2. The parties hereto, in exercise of the powers of amendment conferred upon them by Clause IX of the Trust Deed and of any [other] powers enabling them to do so, hereby amend the Old Rules by cancelling the Old Rules in their entirety … and substituting for them the Rules.”

(The word ‘other’ only appears in the 1980 deed.)

Further vouching
[21]      From the outset of this action, the defenders have queried whether the ‘triple-lock’ mechanism was followed in respect of the various amendments to the 1947 scheme.  They called on the trustees to disclose vouching documents in order to check that the necessary notices were published, the general meetings held and the two-thirds’ majorities secured.  In response the trustees carried out extensive investigations.  They examined over eighty boxes of documents and asked former chairmen of the trustees about their recollection.  These enquiries were largely unsuccessful.  The trustees did not, for example, discover minutes of the meetings specified by the triple lock mechanism.

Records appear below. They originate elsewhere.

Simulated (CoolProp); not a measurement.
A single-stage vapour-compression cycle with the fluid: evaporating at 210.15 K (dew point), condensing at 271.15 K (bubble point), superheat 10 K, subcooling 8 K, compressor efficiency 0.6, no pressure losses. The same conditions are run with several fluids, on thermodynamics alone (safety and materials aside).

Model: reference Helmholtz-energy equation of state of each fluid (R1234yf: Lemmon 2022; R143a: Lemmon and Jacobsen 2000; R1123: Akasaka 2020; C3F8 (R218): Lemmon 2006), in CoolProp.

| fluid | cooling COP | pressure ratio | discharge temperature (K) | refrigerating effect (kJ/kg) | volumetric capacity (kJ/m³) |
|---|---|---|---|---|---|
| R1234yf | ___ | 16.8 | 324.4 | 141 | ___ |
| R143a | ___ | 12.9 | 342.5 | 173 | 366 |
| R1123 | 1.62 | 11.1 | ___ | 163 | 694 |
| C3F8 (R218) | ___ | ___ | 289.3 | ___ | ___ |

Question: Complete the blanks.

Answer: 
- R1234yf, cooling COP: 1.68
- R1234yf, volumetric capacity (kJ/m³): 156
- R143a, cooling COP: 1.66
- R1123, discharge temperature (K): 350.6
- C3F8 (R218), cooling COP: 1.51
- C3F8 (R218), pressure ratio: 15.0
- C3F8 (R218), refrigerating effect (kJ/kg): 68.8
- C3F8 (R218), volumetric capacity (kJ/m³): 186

[22]      The trustees did unearth some relevant documents.  They found a notice published in the Glasgow Herald on 15 September 1980.  It intimated that the triple lock meetings would be held on 16 October 1980 to consider a resolution to approve the 1980 amendment.  The trustees also located the minute of a meeting of the executive committee of the Fund held on 8 February 1990.  It states that the 1990 deed was read over at the meeting and that the committee agreed that it would be signed at the ensuing managers’ meeting.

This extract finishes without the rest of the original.